The New Orleans Museum of Art (NOMA) and its Sydney and Walda Besthoff Sculpture Garden are home to innovative exhibitions, installations, educational programs, and research. Exploring human creativity across time, cultures, and disciplines, the global scope of the museum’s initiatives open a vibrant dialogue with the history and culture of New Orleans. The museum stewards a collection of nearly 50,000 works, with exceptional holdings in African art, photography, decorative arts, and Japanese art, as well as strengths in American and French art, and an expanding collection highlighting contemporary artists. The museum’s exhibitions and dynamic learning and engagement offerings serve as a forum for visitors to engage with diverse perspectives, share cultural experiences, and foster a life of learning at all ages. Recent exhibitions include Black Orpheus: Jacob Lawrence and the Mbari Club, Called to the Camera: Black American Studio Photographers, The Orléans Collection (an exhibition of forty European masterpieces from the collection of the city’s namesake, Philippe II, Duc d’Orléans), East of the Mississippi: Nineteenth Century America Landscape Photography, and Changing Course: Reflections on New Orleans Histories (seven contemporary art projects focusing on reimagining stories from the city’s past).  

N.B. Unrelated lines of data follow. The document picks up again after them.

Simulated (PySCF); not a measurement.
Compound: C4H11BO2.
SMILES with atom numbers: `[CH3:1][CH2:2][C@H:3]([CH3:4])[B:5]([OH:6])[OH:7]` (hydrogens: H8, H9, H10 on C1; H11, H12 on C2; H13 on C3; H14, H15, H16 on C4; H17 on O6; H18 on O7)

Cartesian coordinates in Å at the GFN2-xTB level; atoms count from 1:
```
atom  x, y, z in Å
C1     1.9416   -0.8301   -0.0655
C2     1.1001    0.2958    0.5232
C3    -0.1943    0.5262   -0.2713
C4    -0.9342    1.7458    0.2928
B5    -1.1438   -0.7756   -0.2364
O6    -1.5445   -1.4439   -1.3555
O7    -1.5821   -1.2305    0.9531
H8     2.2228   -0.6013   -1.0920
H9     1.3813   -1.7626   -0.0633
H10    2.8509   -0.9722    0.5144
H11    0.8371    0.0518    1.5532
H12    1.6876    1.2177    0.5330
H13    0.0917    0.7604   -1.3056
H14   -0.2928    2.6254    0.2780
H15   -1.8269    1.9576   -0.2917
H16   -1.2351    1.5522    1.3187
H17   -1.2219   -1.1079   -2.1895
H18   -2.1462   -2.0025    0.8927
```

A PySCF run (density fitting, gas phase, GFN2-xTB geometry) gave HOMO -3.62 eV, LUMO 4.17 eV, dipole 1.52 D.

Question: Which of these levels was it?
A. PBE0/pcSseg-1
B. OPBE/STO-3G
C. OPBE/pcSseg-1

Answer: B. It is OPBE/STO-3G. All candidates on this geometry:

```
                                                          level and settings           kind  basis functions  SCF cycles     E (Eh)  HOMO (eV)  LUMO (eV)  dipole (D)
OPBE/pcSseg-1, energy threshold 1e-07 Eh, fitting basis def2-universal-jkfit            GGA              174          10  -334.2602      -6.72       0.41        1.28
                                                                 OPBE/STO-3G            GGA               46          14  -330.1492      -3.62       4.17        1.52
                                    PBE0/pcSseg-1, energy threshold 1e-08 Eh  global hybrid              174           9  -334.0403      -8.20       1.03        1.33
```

NOMA’s 12-acre Sydney and Walda Besthoff Sculpture Garden expands visitors’ experiences of the museum with one of the most notable sculpture gardens in the country. The Besthoff Sculpture Garden, free and open to the public seven days a week, has nearly 100 sculptures and outdoor works of art situated in a unique landscape featuring Spanish moss-laden live oaks and a sinuous lagoon surrounded by an expansive ecosystem of native plants. The works in the garden range from the 19th to the 21st centuries, with pieces by Auguste Rodin, Henry Moore, Louise Bourgeois, Ida Kohlmeyer, Claes Oldenburg, Sean Scully, Maya Lin, Do Ho Suh, Ugo Rondinone, Wangechi Mutu, Hank Willis Thomas, and many others. The Besthoff Sculpture Garden features contemporary design elements—including a sculpture pavilion, an amphitheater, and an architecturally significant canal link bridge connecting the garden’s original 2003 footprint with a 2019 expansion. Its water management practices support the health and resiliency of New Orleans City Park and the surrounding environment. Throughout the year, NOMA hosts outdoor programs in the Besthoff Sculpture Garden including festivals, performances, wellness classes, tours, and more.